Computer and Internet Technologies: Effects On Well-Being for Young Adults With Physical Disabilities
Methods: This study uses the 2007 and 2008 panels of the National Longitudinal Study of Youth 97, a continuing longitudinal panel study of individuals born between 1980-1984. A descriptive analysis of variables of interest – disability status, computer/Internet use – was conducted to examine the “digital divide” between those with and those without physical disabilities. Separate binary logistic regression models measured how disability status contributed to computer/Internet access, and dichotomous measures of well-being, productive activity, general health, life satisfaction, and depression. We also consider moderating effects of age, race, gender, poverty and educational attainment.
Results: Descriptive analyses indicate that young adults with physical disabilities perceive access to the Internet and report accessing websites and computers at significantly lower rates than those without disabilities. Additionally, males, those of color, with less education, and who live below 300% of the poverty level had lower odds of use than their more advantaged counterparts. After controlling for computer/Internet use and other covariates, those with disabilities had significantly higher odds of experiencing depression, 44% lower odds of being engaged in productive activity, 41% lower odds of positively rating life satisfaction, and 40% lower odds of positively rating health compared to non-disabled peers.

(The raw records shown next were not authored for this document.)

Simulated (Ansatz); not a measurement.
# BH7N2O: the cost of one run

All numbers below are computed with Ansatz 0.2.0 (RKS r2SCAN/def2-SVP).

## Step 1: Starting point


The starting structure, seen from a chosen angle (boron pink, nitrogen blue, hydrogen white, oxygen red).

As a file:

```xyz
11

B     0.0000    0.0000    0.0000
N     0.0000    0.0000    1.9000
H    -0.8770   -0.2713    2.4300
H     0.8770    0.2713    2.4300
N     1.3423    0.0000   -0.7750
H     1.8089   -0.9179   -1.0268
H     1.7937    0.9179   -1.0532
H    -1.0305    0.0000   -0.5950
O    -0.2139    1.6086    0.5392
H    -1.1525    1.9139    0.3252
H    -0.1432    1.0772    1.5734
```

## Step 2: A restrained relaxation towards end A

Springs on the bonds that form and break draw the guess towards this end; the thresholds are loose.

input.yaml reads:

Implications: A digital divide between young adults with and without disabilities suggests that, even within an age cohort whose use of the Internet surpasses that of any other age group, barriers to full participation in society are not overcome through technology. Significantly lower well-being among young adults with physical disabilities coupled with significant positive associations between Internet use and well-being, in general, indicate that adolescents with physical disabilities deserve greater accessibility to computer and Internet technologies. We conclude with implications for policy, social work research, and practice in light of recent funding cuts for educational technology.